Still, even Primakov was not yet opposed so much to NATO expansion
and instead pushed for a more multipolar world. To say that relations
merely “worsened” with the West with NATO's airstrikes in the
Balkans in 1999 is an understatement. NATO's rampant expansionism set
the stage for Russia in the 21st century (103). For better or worse,
Russia found itself poised once more as a counterbalance to the West,
though not on the bipolar level of the Cold War, and Statist Russia
quickly allied itself with nonwestern powers in an attempt at
ensuring a power balance.
Much
of Russia's foreign policy has been reactionary to how the United
States acts. The Chechen War in 1999 has had a lasting effect on
Russia, beyond the obvious tension. Much like how Americans united
around Bush in the aftermath of 9-11, so too did Russians around
Putin, who was a greatly unpopular prime minister (103). Putin was
quite friendly to western interests in the aftermath of 9-11, sharing
with them a mutual concern regarding terrorism. Russia had been
plagued with terrorism since 1999, and Putin saw this as more of a
threat to Russian security than conventional warfare between states
(105). Another event in the United States' continuation of the war on
terror ultimately put the two powers at odds, once more – the
invasion of Iraq. The United States had acted unilaterally,
completing going over the head of the United Nations unlike the
earlier airstrikes at the turn of the century (143). This boiled into
three separate fears: a US policy of regime change, internal
revolutions, and radicalization of Muslims through a perceived clash
of civilizations. Russia perceives the continued expansion of NATO as
a threat of a military bloc right on its border. Russia also blames
the “colored revolutions” as being orchestrated by the United
States, and took steps to expunge “foreign agents” from Russia,
including even the Peace Corps.
Russia
is no longer quite as bound by ideology as it once had been,
particularly under the Soviet era. Russia operates in an incredibly
pragmatic manner, twisting and turning to worm its way through the
obstacles that it finds itself within. These often result in longterm
policy changes, as a direct result of experience, drastically
changing the political landscape of the country. “Persistent
factors” are not so persistent; reducing Russian foreign policy to
a formula will often leave an analyst surprised and dumbfounded.

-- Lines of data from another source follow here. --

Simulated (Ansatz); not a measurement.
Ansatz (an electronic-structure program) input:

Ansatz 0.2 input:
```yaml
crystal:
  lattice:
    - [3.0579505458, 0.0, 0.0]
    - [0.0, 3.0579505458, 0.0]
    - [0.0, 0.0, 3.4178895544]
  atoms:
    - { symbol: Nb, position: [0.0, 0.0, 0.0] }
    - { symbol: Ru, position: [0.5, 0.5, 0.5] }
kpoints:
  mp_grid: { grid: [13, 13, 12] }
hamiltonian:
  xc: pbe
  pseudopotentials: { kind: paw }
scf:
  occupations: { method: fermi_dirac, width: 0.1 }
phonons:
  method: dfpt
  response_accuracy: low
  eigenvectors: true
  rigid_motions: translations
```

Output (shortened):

Russia's attempts at westernization were derailed by sharp, painful
situations, and terrorism's influence on the country is third only
perhaps to Israel and the United States. It is important to keep an
eye on Russia's approach to foreign policy in the brewing turmoil
within the Middle East, especially given their feelings of being
“duped” by the United Nations with regards to Libya – and now
they stand flatly opposing interventionism in Syria.
Works
Cited
Tsygankov,
Andrei P. Russia's
Foreign Policy: Change and Continuity in National Identity.
2nd ed. Lanham, Maryland: Rowman and Littlefield, 2010. Print.